Facelift for Neglected Harare Kopje
Harare City Council will soon renovate the Kopje area as they move to restore the historical site to its former glory following years of neglect.
The Kopje, discovered on 13 September 1890 as a potential tourist destination, is in a state of neglect with vandalism and litter rendering the site an eyesore.
A once must visit site for locals and tourists alike, Harare Kopje provides not only the best viewpoint of the city but is also a serene atmosphere for those wishing to relax and take a break from the huff and puff of the busy streets of the capital.
During a tour of Kopje on Wednesday, Harare Mayor, Councillor Bernard Manyenyeni said the area cannot be left to die and be abused as it offers the best panoramic view of the capital city.

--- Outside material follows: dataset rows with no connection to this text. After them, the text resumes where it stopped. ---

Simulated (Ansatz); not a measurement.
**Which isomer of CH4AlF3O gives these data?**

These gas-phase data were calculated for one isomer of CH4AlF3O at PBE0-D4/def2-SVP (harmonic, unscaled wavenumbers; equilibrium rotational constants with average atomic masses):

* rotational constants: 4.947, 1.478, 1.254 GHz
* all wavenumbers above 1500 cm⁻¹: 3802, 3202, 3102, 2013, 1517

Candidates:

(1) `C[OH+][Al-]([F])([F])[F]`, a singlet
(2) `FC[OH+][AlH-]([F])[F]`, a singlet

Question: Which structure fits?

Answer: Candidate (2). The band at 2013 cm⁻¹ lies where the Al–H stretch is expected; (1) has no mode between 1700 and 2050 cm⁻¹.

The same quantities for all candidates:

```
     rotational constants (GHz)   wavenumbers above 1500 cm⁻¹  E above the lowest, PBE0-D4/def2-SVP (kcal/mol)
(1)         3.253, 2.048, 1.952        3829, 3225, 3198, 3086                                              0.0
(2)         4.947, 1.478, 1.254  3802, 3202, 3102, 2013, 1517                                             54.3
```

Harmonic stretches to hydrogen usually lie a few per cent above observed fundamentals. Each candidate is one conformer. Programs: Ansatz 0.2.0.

“We need to move in quickly to save this this historical site which has been an eyesore and a free for all place. This is place we need to preserve so that people who want to come in and relax can do so but that cannot happen with the current state it is in,” said Manyenyeni.
He said council has already started clearing bushes around the site with renovations set to commence soon.
“We have prepared a working document which will tell us how we should proceed. The pride of this place is not necessarily in the economic value but if there are any avenues which we make money out of this place, then we will explore them,” he said.
According to Godhi Bvocho, Regional Director National Museum and Monuments, the kopje has two historical dimensions.
It was a residence for the local ethnic group, the Mbare people, under chief Mbare who lived there for quite a long time.
Archaeological evidence suggest that Fort Salisbury, as it came to be known in the late 1890s, belonged at that time to Chief Gutsa’s people who had taken possession of the Kopje from Chief Mbare.
It is thought that the name Harare was derived from the name of Chief Neharawa.
The chieftain ruled over a tribe who were the early inhabitants of Zimbabwe. Along with the various autonomous Shona tribes, they combined to form the Rozvi State which contained most of present-day Zimbabwe in the early 19th century.